Tuesday, 17 March 2009

It has come to my attention that I have a problem/problems to deal with at the moment, and that I'm not dealing with it very well. Friday became Saturday became Sunday became Monday became Tuesday, and this week five days became one blur I'll never get back. This is nothing new. And this is what is a pain.

Empires have been built on excess. Name me one empire in all of history, that did not fall apart.

Sunday, 15 March 2009

This is a stream of subconsciousness:

This is the one thing I have which keeps me from feeling as old as I really am, and I'll be damned if I let you take it from me in one night. But does she even know how much she's torn you apart and left you scrambling to re-join the pieces? No, but this whole thing is testament to how she hit my life like a fucking hurricane, and how I'm still stuck on her, even now. Months have passed and I'm still here, talking about her like she's God when she doesn't even really know that she's anything to me, let alone everything.

Sounds like you need help. Tell me about it. I know it's not right, how I think and project sometimes. Certain films are meant to be cautionary tales, not semi-documentaries, and certain songs are meant to be melodrama, not biography.

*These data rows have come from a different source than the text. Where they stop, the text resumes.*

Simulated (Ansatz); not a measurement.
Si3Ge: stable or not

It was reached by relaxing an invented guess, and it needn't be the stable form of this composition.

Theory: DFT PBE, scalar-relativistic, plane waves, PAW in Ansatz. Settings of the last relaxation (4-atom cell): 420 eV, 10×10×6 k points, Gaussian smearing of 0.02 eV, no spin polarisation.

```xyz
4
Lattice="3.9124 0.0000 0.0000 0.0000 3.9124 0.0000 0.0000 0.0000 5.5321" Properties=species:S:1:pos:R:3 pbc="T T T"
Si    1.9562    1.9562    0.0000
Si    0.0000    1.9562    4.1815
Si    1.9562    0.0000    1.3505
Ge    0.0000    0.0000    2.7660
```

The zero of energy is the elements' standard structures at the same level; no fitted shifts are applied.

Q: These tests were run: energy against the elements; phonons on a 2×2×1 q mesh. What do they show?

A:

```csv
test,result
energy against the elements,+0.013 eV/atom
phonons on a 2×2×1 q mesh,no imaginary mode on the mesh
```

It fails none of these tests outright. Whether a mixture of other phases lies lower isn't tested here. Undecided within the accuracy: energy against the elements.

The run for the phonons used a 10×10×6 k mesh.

Like them, their words and songs. Too right. And this is where the irony sleeps, that a band we both seperately lived through in our fragile headstrong youths is bringing us together in our fragile heartbroken adulthoods, just a few years too late. I know that every word we sing together will cut through me like a knife, and while I know my little sister will be there to hold me together, (and I thank something or someone every day that I've found her and she'll be there to hold my hand when I need her to) I still know that I'll be torn to shreds come the night.

Look at this, another tribute to how much you've gutted me, and how much I want you to step in and be my lungs that breathe and my heart that beats, even now.

I shouldn't be allowed out the house, people ruin me.